Three Philadelphia professors, including Ralph Walkling and Jie Cai from Drexel University, won an award Nov. 16 for their research about the impact of social ties on financial investments.

Walkling, the Stratakis Chair in Corporate Governance and Accountability, and Cai, professor of finance, worked with Lehigh University’s Ke Yang to investigate the social networks between firm directors and Wall Street executives. They concluded that more social ties result in higher trading costs for individual investors.

The professors recently received the Outstanding Paper recognition in the investments category for the 2011 Southern Finance Association Annual Meeting, which was held in Key West, Fla.

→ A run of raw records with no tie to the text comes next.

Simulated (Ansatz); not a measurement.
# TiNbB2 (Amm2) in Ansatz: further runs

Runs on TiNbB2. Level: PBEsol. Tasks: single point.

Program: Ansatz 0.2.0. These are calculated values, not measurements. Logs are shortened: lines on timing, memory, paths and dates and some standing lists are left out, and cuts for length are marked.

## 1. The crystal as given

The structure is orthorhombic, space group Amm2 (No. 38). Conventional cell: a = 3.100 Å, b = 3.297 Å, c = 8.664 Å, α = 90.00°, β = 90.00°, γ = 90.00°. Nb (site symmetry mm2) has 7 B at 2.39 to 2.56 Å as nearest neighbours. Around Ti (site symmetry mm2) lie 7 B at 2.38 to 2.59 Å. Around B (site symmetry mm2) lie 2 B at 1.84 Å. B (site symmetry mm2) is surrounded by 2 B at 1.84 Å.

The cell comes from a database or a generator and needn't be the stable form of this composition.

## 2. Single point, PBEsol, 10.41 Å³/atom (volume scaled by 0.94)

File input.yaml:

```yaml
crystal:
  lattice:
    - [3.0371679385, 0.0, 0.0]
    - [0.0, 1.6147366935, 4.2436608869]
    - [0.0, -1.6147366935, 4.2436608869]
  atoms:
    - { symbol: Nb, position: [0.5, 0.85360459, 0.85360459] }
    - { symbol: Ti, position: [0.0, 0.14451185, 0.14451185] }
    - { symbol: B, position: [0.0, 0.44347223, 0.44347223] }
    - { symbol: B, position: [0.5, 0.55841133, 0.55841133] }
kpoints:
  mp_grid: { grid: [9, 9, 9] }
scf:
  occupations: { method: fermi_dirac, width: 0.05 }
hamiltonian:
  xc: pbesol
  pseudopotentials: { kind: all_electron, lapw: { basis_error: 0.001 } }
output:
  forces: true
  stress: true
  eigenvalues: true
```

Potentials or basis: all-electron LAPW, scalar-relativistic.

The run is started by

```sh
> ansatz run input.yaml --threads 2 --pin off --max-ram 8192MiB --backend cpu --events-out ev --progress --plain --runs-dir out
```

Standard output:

There were two components to their research: relationship observation and statistical analysis. BoardEx, a business networking service that examines relationships between executives, was used to track personal ties between firm directors and Wall Street. Over 18,000 firm observations from 2000 to 2008 were used to demonstrate the actual costs of trading.

“BoardEx is where the social connections come from,” Walkling said about the observational research. “[The statistical research] is based on actual stock priced movements of the companies.”

Social ties from employment positions, educational backgrounds and leisure activities were also observed. Nonverbal social cues expressed though these connections can have impacts on trading costs.

“I infer information from just watching what happens to my neighbor, driving a new expensive car or canceling a long-anticipated vacation,” Walkling said. They used these analyses of nonverbal social cues as part of their research, taking it beyond just numbers and statistics.

More information flows between connections established from educational backgrounds or leisure activities as opposed to employment connections. Nonprofessional ties tend to facilitate this transfer of information more. It is the concept of friends informing friends when something is happening in the financial world.

The professors found that firms operated by connected directors increase costs to shareholders, thus decreasing the shareholders’ wealth. They estimate that an average firm with eight connected directors has an increase in cost upward of $213 million.

The Sarbanes-Oxley Act holds companies accountable for more of their actions. It was passed in 2002 to decrease the flow of insider information and trading. On average the act has lowered the effect of social ties on trading by 60 percent.

“Sarbanes-Oxley increased the public awareness of corporate governance and the importance of protecting privileged information,” Walkling commented in an email.

Deaths of Wall Street executives and the costs of trading were also analyzed by the professors. They found that a death usually caused a reduction in bid-ask spread, which is the gap between a seller’s lowest selling price and a buyer’s highest buying price.

“The spread widens (trading costs increase) to adjust for the increased possibility of informed trading.  When the connection is severed by the death of the executive, the spread decreases (trading costs are reduced),” Walkling wrote in an email about the reduction in bid-ask spread. “This effect reinforces the idea that social connections matter.”

Walkling, Cai and Yang submitted their award-winning paper to different academic journals to be considered for publication. They are looking further at the connections held within the financial world and continue to research the topic.